This is one of several ideas Lehto had, and was working on, after he left Bungie. “I’d poke around – I did some story-building for a couple of other ideas – but this one kept percolating back up to the top to the point where I was, like, why don’t I just pursue that? It sounds really fun.” Originally it was envisioned as a spiritual successor to Myth: The Fallen Lords, the Bungie realtime tactics game released in 1997, which was the first project Lehto worked on at the studio. But as he developed the first prototype, “it quickly took a very, very different path. We wanted to try introducing a firstperson shooter mechanic into this universe, and see what we could do to invent, essentially, gameplay mechanics that no-one else is doing right now.”

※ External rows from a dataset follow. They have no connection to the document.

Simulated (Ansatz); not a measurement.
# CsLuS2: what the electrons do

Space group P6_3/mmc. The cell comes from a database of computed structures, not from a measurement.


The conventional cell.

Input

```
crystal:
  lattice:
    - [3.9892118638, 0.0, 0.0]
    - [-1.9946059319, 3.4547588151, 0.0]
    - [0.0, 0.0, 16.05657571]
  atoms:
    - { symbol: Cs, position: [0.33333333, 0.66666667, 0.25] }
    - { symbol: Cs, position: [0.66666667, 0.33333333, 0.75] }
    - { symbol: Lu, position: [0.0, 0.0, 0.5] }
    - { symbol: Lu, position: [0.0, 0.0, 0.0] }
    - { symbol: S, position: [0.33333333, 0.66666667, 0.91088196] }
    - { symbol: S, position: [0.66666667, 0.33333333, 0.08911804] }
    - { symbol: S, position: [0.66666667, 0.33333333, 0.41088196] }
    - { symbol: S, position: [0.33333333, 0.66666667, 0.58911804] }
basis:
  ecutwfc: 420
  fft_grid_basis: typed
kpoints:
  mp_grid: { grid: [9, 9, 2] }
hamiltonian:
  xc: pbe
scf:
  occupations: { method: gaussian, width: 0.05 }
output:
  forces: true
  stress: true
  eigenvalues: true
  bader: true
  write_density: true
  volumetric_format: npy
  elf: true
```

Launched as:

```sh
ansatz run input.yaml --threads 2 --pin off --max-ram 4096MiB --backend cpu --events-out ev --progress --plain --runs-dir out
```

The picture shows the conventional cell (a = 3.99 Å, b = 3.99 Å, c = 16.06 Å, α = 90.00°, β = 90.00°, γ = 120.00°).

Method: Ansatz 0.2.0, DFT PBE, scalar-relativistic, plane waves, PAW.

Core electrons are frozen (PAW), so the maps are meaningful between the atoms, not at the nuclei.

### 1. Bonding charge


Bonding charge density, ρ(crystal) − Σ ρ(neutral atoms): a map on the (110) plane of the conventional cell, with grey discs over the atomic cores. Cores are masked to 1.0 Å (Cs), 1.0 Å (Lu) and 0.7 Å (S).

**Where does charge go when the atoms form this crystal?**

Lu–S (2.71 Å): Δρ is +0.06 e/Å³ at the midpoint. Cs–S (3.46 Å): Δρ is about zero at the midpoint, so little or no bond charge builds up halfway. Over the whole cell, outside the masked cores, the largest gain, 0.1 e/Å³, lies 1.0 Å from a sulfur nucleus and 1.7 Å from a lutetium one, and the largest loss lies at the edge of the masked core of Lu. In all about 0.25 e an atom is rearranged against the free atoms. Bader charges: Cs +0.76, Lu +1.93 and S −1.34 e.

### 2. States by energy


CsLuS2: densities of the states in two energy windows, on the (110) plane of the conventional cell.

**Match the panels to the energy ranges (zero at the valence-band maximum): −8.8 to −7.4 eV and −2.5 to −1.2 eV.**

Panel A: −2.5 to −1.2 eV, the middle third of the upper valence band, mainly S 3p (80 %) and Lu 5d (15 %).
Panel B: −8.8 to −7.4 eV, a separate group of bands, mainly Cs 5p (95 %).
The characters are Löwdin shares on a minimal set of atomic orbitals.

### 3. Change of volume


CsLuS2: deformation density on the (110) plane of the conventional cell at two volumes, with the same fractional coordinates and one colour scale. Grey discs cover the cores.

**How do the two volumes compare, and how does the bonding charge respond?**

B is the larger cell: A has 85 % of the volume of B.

The result sees you, as Shoal, piloting a gravcycle – there are several class types in the game, varying in weight, mobility and loadout – while simultaneously commanding a squad of up to four AI-controlled ground troops. The latter
come in four class archetypes, each with a bespoke loadout and a special ability activated using the D-pad and governed by a cooldown timer: grenades, slow fields, mortar strikes, ground pounds. “The way we’re developing the game,” Lehto says, “is thinking of you as the pilot, the gravcycle as your right hand, and your crew on the ground as your left. You are a unit together, not two separate entities.”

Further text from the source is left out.